September 3, 2019

Digital Document Management and Automation for the Intelligent Enterprise

No one wants to be called a ‘paper-pusher’ these days. The connotation of the term has become that of negativity and waste, but the function of the paper-pusher role hasn’t gone away as organizations strive to go digital. In most cases, the processing of the digital document still requires the ‘paper-pusher’ role whether that includes routing, mark-ups, revisions, approvals, indexing, or filing.

Removing the paper has had the effect of increasing the document management problem. Piles of paper have become terabytes of files. Organizations are having to deal with multiple ingestion points, file types and repositories. Beyond basic capture to get paper into a digital format, the true realization of value occurs when the documents are digitally accessible, shareable, and searchable.

Automating the Paper-Pusher

Assessments of current transactional and operational processes typically reveal a status quo of manual classifying within the organizations. A national automotive maintenance and services company centrally processing 20 banker boxes a month with an average of 5,000 bills of lading and related store location documents required twenty individuals to complete the document ingestion and indexing.
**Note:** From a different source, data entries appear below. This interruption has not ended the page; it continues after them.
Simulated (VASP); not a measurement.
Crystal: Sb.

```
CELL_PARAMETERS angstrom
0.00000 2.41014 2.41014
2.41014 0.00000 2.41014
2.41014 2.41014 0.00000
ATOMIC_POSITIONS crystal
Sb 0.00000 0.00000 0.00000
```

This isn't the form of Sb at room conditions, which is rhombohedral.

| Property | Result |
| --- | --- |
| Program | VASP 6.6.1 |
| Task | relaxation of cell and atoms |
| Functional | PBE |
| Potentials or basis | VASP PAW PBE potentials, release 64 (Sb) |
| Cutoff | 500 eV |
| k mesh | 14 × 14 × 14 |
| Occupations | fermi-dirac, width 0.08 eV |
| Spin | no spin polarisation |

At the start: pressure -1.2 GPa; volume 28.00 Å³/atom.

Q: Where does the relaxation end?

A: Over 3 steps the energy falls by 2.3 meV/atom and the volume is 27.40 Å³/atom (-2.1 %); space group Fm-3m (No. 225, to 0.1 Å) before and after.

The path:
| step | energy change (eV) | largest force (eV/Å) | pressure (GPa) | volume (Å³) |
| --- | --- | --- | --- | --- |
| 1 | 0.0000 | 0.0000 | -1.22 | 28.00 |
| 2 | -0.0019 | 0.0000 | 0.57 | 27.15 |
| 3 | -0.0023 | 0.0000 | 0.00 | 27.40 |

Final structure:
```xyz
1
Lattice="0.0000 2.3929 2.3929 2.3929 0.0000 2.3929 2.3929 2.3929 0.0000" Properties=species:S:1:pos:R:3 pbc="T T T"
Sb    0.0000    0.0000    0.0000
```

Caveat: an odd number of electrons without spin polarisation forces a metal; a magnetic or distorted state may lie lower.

Applying optimizations enabled the automation of the data extraction process to find, extract and classify key information from complex and variable documents based on data extraction rules to recognize pattern types of words and other document identification options. To validate and improve the auto-classification accuracy, rules where implemented to verify the extracted data against the master database system and to verify the information against simple to complex business conditional rules to identify data issues.

The results of implementing intelligent capture for the national automotive services company were dramatic. With the capture processes automated and data extraction rules working, one indexer now handles the same monthly volume of documents that previously required twenty individuals.